Gardens of The Moon - Style and Themes

Style and Themes

Stephen Moss writes in the Guardian of Gardens of the Moon, "what does it exactly mean?" He adds: "And what about the sentence, 'The winds were contrary the day columns of smoke rose over the Mouse Quarter of Malaz City'? Shouldn't that have a preposition, I ask Mr Erikson politely?" And for the uninitiated Moss parses a paragraph from the novel:

"It was midday, but the flash and thundering concussion of magery made the air seem dark and heavy. Armour clanking, a soldier appeared along the wall... The man leaned vambraced forearms on the battlement, the scabbard of his longsword scraping against the stones. 'Glad for your pure blood, eh?' he asked, grey eyes on the smouldering city below." Coming to terms with this 523-page book is clearly going to take a while, though the seven-page glossary explaining the structure of Malazan civilization, the mores of the Barghasts, Darus, Gadrobis and Jaghuts, and the geography of Darujhistan will undoubtedly help.

Additionally, Moss compares Garden of the Moon's complex plot to Joyce's Finnegans Wake: "...I don't want to be unfair to him. Was James Joyce ever pressed for a detailed textual analysis of Finnegans Wake?"

Andrew Leonard, writing for Salon.com, explains that the complexity of Gardens of the Moon offers the reader the opportunity to explore a rich and varied new world:

Erikson is a master of lost and forgotten epochs, a weaver of ancient epics on a scale that would approach absurdity if it wasn't so much fun. His time span ranges over hundreds of thousands of years. Races (both human and nonhuman), cultures, empires and even gods rise and fall. Vast struggles range across multiple continents and dimensions of time and space. There are so many fragments of myth, so many hints of back-story unending, and so little explained, that it is all the reader can do to comprehend what is going on, to hang on to the narrative as if clinging by one hand to the underbelly of a flying dragon. (And yes, there are dragons, and magic swords, and quests, too. But not a whole lot of teenagers.)

Erikson trained as an archeologist, which is apparent in the world he creates in which ruins abound, and history goes back for hundreds of millennia. The concept of time, and epochs spanning eras and ice ages are apparent in the plot of Gardens of the Moon. Moreover, the span of time is so great that tribes are long lost, some characters, once gods, are "themselves living fossils", and others have been at war with the gods for a long time.

The world Erikson creates in the first book of the Malazan series, is immense and immensely immersed in time. Leonard writes: "One character, Icarium, 'a mixed blood Jaghut wanderer' who pops up from time to time wreaking havoc, and who has lived for eons, suffers from his own devastating memory loss, trapped in an eternal search for the truth of his own identity. Everyone, it seems, must at one point or another struggle with the immensity of this world's past."

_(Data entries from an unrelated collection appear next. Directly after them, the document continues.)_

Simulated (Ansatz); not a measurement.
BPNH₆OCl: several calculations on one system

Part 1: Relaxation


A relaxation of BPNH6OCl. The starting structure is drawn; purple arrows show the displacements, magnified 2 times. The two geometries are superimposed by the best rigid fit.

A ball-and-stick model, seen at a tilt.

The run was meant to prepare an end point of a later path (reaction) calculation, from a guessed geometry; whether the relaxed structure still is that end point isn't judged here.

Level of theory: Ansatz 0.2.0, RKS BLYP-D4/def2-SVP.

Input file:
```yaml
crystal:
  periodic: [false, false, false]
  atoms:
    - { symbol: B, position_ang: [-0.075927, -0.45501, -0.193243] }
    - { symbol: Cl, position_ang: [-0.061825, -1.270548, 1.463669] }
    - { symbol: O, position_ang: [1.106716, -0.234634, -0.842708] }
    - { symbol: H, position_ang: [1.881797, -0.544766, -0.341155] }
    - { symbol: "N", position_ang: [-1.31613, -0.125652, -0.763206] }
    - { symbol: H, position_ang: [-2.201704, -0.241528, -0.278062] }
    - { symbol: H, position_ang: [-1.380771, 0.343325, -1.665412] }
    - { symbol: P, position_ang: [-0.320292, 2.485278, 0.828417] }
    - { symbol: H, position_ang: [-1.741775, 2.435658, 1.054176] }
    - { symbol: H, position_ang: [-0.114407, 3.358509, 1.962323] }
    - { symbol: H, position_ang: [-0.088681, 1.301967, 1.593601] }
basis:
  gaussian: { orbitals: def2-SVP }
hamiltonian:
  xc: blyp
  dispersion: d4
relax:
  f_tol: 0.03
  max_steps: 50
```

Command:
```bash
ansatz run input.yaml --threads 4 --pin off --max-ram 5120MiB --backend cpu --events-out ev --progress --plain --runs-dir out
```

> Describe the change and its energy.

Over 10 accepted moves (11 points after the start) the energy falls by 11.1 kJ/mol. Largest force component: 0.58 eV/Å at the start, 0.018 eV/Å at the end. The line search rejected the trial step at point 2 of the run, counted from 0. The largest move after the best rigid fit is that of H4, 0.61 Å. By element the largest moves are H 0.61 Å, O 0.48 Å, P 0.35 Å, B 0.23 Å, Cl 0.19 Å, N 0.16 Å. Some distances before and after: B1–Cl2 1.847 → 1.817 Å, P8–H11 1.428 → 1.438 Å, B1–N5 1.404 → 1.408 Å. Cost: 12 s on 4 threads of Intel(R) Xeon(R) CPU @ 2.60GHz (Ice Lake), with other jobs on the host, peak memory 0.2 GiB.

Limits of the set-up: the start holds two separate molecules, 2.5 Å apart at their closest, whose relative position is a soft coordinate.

Gardens of the Moon opens with a war scene and continues to follow the ebb and flow of war across the Malazan empire. Leonard writes about the series: "War is a constant – from continent to continent, century upon century. Erikson's universe is a violent one, Gothic in intensity, without clear demarcation between good and evil. It's perhaps more like the real world, then, than most fantasy, which so clearly differentiates between light and dark."

Furthermore, Leonard believes summarising the plot is "cheating."